The second best option when others you hoped would take the lead can’t or won’t do so is for local activists to step into the leadership role themselves.  Time and time again: on campuses, at food-coops, within churches and cities (including Somerville) it was local people, many of whom had never participated in pro-Israel activism in their lives, who rose to the occasion, organized the community, and handed the BDSers their latest humiliating defeat.

The third (and my favorite) alternative, however, is when local activists and mainstream organizations that might be bitterly divided over political issues (J Street, or even the Middle East conflict generally) put aside those differences to work together towards a common goal (the defeat of BDS) with an understanding that such solidarity did not require them to agree on all things, or even continue to work together in coalition after the battle was done.

This is the situation I wrote about at the end of the three-year Somerville divestment saga, a series of campaigns that involved people who usually spend all their waking hours bad-mouthing one another to put aside mutual hostility in order to staple signs onto pieces of wood, stand in front of polling places, hand out literature, and perform other concrete, vital tasks that left no time for political bickering.
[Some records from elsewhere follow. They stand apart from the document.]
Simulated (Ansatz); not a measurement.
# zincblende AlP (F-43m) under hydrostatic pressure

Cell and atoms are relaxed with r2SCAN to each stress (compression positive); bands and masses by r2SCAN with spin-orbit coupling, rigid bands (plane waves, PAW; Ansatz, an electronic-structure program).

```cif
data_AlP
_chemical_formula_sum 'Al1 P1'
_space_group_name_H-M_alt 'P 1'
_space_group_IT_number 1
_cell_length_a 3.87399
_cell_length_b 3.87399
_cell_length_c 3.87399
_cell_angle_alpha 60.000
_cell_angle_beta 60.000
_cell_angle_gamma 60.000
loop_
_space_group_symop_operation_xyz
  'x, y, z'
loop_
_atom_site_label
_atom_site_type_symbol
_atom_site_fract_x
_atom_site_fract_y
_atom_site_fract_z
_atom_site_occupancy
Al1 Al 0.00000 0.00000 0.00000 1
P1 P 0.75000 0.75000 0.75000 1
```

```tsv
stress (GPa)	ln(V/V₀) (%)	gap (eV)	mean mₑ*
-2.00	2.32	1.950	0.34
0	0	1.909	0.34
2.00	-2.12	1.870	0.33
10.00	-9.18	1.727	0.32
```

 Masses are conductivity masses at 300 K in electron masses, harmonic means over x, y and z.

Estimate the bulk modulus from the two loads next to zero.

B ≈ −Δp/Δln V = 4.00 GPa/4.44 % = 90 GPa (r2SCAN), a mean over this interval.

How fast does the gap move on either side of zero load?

Such a project-oriented approach lets people who ultimately care about Israel (even if they have different ways of expressing that care) to do some practical good (kick the BDSers’ butts) by fighting side-by-side.  And you’d be surprised how hard it is to trash someone on your blog a week after you’ve just fought (and won) the good fight alongside them.

Now we are involved with a long war and do not have the people or resources to enter every fight with the army we want, or even to win every battle.  But given that BDS is getting to the middle of its second decade with little more than a handful of meaningless student council resolutions under its belt, I’m guessing that the chemistry described above exists in enough places to be making the difference.

BDS, the Trade Protection Act, and Israel

6 Mar

Given the amount of ink that’s been spilled over toothless student council votes taken place in less than 1% of US college campuses, it’s surprising that the biggest BDS story of the year (if not the last several years) has gotten virtually no coverage.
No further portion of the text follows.